State News Roundup
A New Jersey Department of Education investigation has corroborated the state attorney general's charge that state vocational-education officials illegally channelled nearly $1 million in contracts, Education Commissioner Saul Cooperman told the state Board of Education this month.
Mr. Cooperman said he ordered the internal investigation last November after learning of the state legal office's probe of favoritism and other irregularities in the vocational-education division's handling of grant proposals from local school districts and from a vocational clearinghouse associated with Rutgers University.
"What we had working was a highly circuitous system, geared to friends and an old-boy network," Mr. Cooperman told the board. "Such actions constitute violations of public trust and fiduciary responsibility as well as abuse of authority."
The department's investigation found that, in fiscal 1988 alone, the state awarded $800,000 in "tainted" grants, he said. The state disbursed $190,000 but was able to stop payment on the remaining $610,000.
His investigation found, he said, that since 1985 a total of $800,000 in state and federal money had been disbursed under the scam.
Six department officials, including Gordon Ascher, head of the division, have been fired and another has been suspended since the situation came to light; Mr. Cooperman has declined to link the personnel changes with the investigation.
The board appointed Lloyd J. Newbaker to head the vocational-education division. Mr. Newbaker has been acting director for the past two months. Before that, he was a special assistant to Mr. Cooperman.
The state attorney general's investigation is expected to be completed in about six weeks.
A Rhode Island program that awards forgivable college loans to talented high-school seniors who plan to teach had attracted so little interest by the end of last month that state officials decided to extend by two weeks the March 1 deadline for accepting loan applications.

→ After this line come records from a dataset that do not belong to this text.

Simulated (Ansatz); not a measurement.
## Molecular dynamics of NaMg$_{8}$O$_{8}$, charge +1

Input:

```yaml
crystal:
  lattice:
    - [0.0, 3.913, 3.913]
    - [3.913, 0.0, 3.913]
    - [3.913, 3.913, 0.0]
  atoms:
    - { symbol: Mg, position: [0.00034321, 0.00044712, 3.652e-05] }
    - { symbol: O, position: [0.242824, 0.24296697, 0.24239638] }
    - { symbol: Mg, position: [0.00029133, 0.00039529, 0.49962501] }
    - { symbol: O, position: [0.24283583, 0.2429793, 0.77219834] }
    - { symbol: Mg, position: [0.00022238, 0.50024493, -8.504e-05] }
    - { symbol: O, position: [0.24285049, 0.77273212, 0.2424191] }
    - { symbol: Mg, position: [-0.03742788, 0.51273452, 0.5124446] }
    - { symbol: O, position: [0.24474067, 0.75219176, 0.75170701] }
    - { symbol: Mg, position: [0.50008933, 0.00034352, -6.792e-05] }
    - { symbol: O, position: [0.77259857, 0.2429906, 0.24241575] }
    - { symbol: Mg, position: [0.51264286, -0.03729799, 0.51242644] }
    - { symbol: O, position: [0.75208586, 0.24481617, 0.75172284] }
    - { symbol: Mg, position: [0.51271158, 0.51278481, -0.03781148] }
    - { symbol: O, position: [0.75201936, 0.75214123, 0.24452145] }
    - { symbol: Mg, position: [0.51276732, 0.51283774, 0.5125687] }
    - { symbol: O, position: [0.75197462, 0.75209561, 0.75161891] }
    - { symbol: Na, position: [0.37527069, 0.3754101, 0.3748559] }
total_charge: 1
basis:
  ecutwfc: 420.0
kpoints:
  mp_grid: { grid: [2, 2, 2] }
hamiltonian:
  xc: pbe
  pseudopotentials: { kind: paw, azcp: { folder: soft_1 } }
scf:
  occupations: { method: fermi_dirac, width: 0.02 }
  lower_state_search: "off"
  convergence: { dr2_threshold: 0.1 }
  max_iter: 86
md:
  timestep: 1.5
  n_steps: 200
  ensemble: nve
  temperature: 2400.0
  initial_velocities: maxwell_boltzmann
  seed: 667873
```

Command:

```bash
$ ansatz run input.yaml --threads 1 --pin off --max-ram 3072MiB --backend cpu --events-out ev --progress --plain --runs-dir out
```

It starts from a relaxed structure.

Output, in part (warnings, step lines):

The ensuing press coverage of the decision to extend the deadline, however, appears to have given the program a needed boost. By March 7, 42 students had applied for the 20 available loans, up from seven students the week before, according to Mary Ann Welch, an analyst for state's higher-education assistance authority.
State officials had been relying on high-school guidance counselors to tell students about the program, which awards $5,000 a year to top-ranking seniors who intend to pursue teaching careers.
"Sometimes it takes parents reading an article in the paper before they get on the backs of their kids and say go apply for this program,'' Ms. Welch said last week.
Two years of teaching in the state's public schools will pay off one $5,000 loan.
Nearly 400 people from a wide range of careers--more than three times the number that can be accommodated--have applied to participate in Connecticut's new "alternative route" to teacher certification.
The high number of "exceptionally well qualified" applicants reflects the success of the state's educational improvements over the past few years, according to Traci Bliss, executive director of the Institute for Effective Teaching of the state's department of higher education.
"People believe teaching is an exciting place to be right now," she said.
Under the program, created by a 1986 school-reform law, 125 prospective teachers will, for a $1,500 fee, take an intensive eight-week training course at Wesleyan University this summer. Those who successfully complete that course will receive 90-day certifications to teach in public schools, after which they can apply for longer-term certifications.